Jason van Bruggen Lowland: Beside the Rising Tide
Canadian photographer and filmmaker Jason van Bruggen’s Lowland looks at the Dutch historical and cultural response to rising sea levels, at a moment when nations across the world are imagining complex hydro-engineering responses to rising water for the first time.
The artist’s recent journeys to his ancestral homeland are informed by an ongoing examination of climate change—whose noticeable effects have now shifted from primarily polar regions to landscapes in the mid-latitudes—and by his parents’ experiences as members of the generation that was “squeezed out” of the Netherlands. Encroaching seas and the ensuing lack of opportunity and space at the time of the 1953 Zeeland flood and after WWII forced many to emigrate.

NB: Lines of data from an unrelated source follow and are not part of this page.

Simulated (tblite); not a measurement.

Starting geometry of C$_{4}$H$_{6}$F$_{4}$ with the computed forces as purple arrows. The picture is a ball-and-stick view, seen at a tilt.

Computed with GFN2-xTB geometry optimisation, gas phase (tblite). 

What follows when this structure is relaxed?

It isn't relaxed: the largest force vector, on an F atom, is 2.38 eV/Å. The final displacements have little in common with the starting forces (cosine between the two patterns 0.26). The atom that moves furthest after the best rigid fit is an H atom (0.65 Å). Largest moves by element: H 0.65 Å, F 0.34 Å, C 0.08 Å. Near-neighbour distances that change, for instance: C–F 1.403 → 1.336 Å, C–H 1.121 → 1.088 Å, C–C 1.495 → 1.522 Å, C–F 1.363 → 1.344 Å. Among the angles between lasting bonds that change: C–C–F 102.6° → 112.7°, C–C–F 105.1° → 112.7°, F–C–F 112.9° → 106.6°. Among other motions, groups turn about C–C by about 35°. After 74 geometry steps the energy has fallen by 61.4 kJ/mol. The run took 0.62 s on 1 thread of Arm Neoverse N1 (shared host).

The manufactured lowlands where people have settled in recent decades are especially susceptible to the impacts of rising water driven by climate change. Nearly sixty percent of the Dutch landscape is below sea level. By looking at Dutch life behind the dijks today, Lowland asks a number of questions, namely: Can we live with climate change? Can we engineer our way out of it? What is the significance of the Dutch example to the rest of the world?
Presented outdoors at Evergreen Brick Works in one of Toronto’s lowest lying areas, van Bruggen’s images ask viewers to contend with the soon to be universal experience of rising water.